Overview:


The purpose of this project is to create an interactive tool that analyses and then predicts a user’s next desired word choice. The tool will use real US data from blog posts, twitter feeds, and news stories to form the basis for these predictions. The data is being provided courtesy of SwiftKey, a technology firm that creates software that uses NLP (Natural Language Processing) within smart phones to suggest words for users to write text messages.


In this phase of the project, we will glance over some features of the data, including word population size of the different text sources, and frequency of certain combinations of words.


Analysis of Line and Word Counts:


First, we’ll want to setup our R directory and read in the three en_US files:


setwd("C:/Users/Zachary/Data Science/Capstone")
require(tm);require(SnowballC);require(data.table);require(ggplot2)

##Read the three US files into R.
main_path <- file.path('.','final/en_US')

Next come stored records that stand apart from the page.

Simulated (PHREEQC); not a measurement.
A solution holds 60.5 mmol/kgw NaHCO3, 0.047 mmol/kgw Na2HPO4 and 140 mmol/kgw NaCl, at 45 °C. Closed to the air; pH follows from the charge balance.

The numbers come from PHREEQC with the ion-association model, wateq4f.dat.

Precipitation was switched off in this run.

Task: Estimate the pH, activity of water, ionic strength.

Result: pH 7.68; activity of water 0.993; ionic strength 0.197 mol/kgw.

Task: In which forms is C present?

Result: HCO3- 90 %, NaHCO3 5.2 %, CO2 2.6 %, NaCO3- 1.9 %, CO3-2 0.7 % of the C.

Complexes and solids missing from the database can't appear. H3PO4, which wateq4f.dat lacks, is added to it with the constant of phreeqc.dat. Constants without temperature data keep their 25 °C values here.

con <- file(paste(main_path, dir(main_path)[1], sep='/'),'r')
en_US_blogs <- readLines(con)
close(con)

con <- file(paste(main_path, dir(main_path)[2], sep='/'),'r')
en_US_news <- readLines(con)
close(con)

con <- file(paste(main_path, dir(main_path)[3], sep='/'),'r')
en_US_twitter <- readLines(con)
close(con)


Next, we will create data frames for the line counts:


##Make a data frame for lines count
lineslength <- c(length(en_US_blogs),length(en_US_news),length(en_US_twitter))
lineslength <- data.frame(lineslength)
lineslength$names <- c("blogs","news","twitter")


We’ll do the same for word count:


##Count words in blogs
blogs_words <- lapply(en_US_blogs, function (x) length(unlist(strsplit(x," "))))
blogs_words <- data.frame(do.call("rbind",blogs_words))
names(blogs_words) <- "Blog Word Count"

##Count words in news
news_words <- lapply(en_US_news, function (x) length(unlist(strsplit(x," "))))
news_words <- data.frame(do.call("rbind",news_words))
names(news_words) <- "News Word Count"

##Count words in twitter
twitter_words <- lapply(en_US_twitter, function (x) length(unlist(strsplit(x," "))))
twitter_words <- data.frame(do.call("rbind",twitter_words))
names(twitter_words) <- "Twitter Word Count"

#Combine words tables
words <- c(sum(blogs_words),sum(news_words),sum(twitter_words))
words <- data.frame(words)
words$names <- c("blogs","news","twitter")


Now, we’ll use ggplot to construct these barplots:


par(mfcol = c(1,2))
ggplot(lineslength,aes(x=names,y=lineslength))+
        geom_bar(stat='identity',fill='blue',color='grey60')+
        xlab('Source') + ylab('Total Lines') + coord_flip() +
        ggtitle('Total Line Count by Source')

#Construct bar graph of word count for each type
ggplot(words,aes(x=names,y=words))+
        geom_bar(stat='identity',fill='green',color='grey60')+
        xlab('Source') + ylab('Total Words') + coord_flip() +
        ggtitle('Total Word Count by Source')


Cleaning and Tokenization:


The next step is to clean the three data sets and collectively break down the data into onegrams,twograms, and threegrams. Essentially, we want to know which a) singular words, b) combinations of two consecutive words, and c) combinations of three consecutive words are most prevalent among the data sources. This understanding will form the backbone of our algorithm later on.


I created a tokenize function which performed the following on the data:

  • Made everything lower-case
  • Removed non-english characters
  • Removed extra spaces before and after words
  • (I attempted profanity filter but did not find success)


Using the tokenize function, I seperately created three RData files containing frequencies of the one,two, and three-grams. After loading them back into R, we can graph them:


load("onegram.RData")
load("twogram.RData")
load("threegram.RData")


We’ll use the hist function to create three histograms for the data. Notice that we’ll use log10 on the data to condense the x-axis into a digestable graph.


par(mfcol = c(1,3))
hist(log10(table(onegram[,2])), xlab="", col = "blue", 
     ylab="Number of words", main = "One-gram")
hist(log10(table(twogram[,2])), xlab="Frequency (log10)", col = "orange", 
     ylab="", main = "Two-gram")
hist(log10(table(threegram[,2])), xlab="", col = "purple", 
     ylab="", main = "Three-gram")


This data tells us that roughly 120 words account for 50% of the frequency of one-grams in the dataset. These are common words like “the”, “and”, and “to”. For three-grams, there are about 30,000 combinations of words that account for 50% of the three-gram frequency. Lots more variability there, and much less concentrated around a small population like one-grams.